SAP Table Connector - RFCtableoption VS PartitionOption

Anonymous
2020-08-05T22:24:03.503+00:00

Dears,

Please help me to understand the difference between rfctableoption and Paritionoption of SAP table connector COPY activity.

Docs says that the rfctableoption is for Dataset filer in SAP and Paritionoption is for READ mechanism from SAP.

  • Extract data from 1-31st July.

Option 1: rfctableoption WHERE DATE GE 20200701 and DATE LE 20200731
Option 2: Paritionoption on column DATE and PartitionLowerbound 20200701 and PartitionUpperBound 20200731

Both options return exactly the same no of records. Since both serve the same purpose, what is the exact difference between these 2 options?

Please help me it has any performance impact on the extraction.

Thanks,

SAP HANA on Azure Large Instances
SAP HANA on Azure Large Instances
Microsoft branding terminology for an Azure offer to run HANA instances on SAP HANA hardware deployed in Large Instance stamps in different Azure regions.
119 questions
Azure Data Factory
Azure Data Factory
An Azure service for ingesting, preparing, and transforming data at scale.
9,525 questions
0 comments No comments
{count} votes

1 answer

Sort by: Most helpful
  1. MartinJaffer-MSFT 26,021 Reputation points
    2020-08-06T21:16:08.023+00:00

    Hello anonymous user and thank you for your question.

    For a very small volume of data, you may not see a difference. For a larger volume the difference matters.

    Please let me explain to the best of my understanding.

    Suppose you have a table "OrdersReceived" growing at 20 million records per month. You want to do a detailed analysis of the past month's data, focusing on the trends of small orders over time. 20 million records is a lot and might take a while to download, especially if kept as a single file.

    In the RFC options, you specify to only pull orders with a value under $1000.

    To speed up the process, you would use Option 2 as you described, setting partition on date, and setting lower bound to month start, end upper bound to month end. Furthermore, you set the maximum number of partitions to 32. This causes up to 32 separate requests to be sent to SAP. Each request will fetch a portion of the date range specified. Each may be written to a separate file depending upon the copy activity sink details.
    In the Copy activity settings you also choose to set parallelism to 4. This causes Data Factory to pull 4 of the partitions at a time. This is a 4 fold improvement over option 1.

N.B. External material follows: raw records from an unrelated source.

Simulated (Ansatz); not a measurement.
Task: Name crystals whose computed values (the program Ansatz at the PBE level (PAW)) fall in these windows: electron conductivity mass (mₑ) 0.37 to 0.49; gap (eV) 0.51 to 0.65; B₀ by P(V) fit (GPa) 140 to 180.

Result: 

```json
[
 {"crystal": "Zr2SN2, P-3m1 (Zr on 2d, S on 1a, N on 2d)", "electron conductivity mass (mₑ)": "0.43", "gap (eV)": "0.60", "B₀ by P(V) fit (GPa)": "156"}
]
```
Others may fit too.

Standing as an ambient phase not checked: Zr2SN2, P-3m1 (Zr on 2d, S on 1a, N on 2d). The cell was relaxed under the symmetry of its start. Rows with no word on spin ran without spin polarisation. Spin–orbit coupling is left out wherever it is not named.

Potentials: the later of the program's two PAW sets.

    If you had specified only 1 partition, then the parallelism would not help; This would be similar to option 1. If you had specified many partitions but only 1 parallelism, only 1 partition would be pulled at a time.

    In short, the partitions enable you to take advantage of parallelism. The RFC is applied to every partition. The partition chunks the data into more manageable sized pieces. Depending upon how you choose the partition, this can also be leveraged for improved performance in later steps.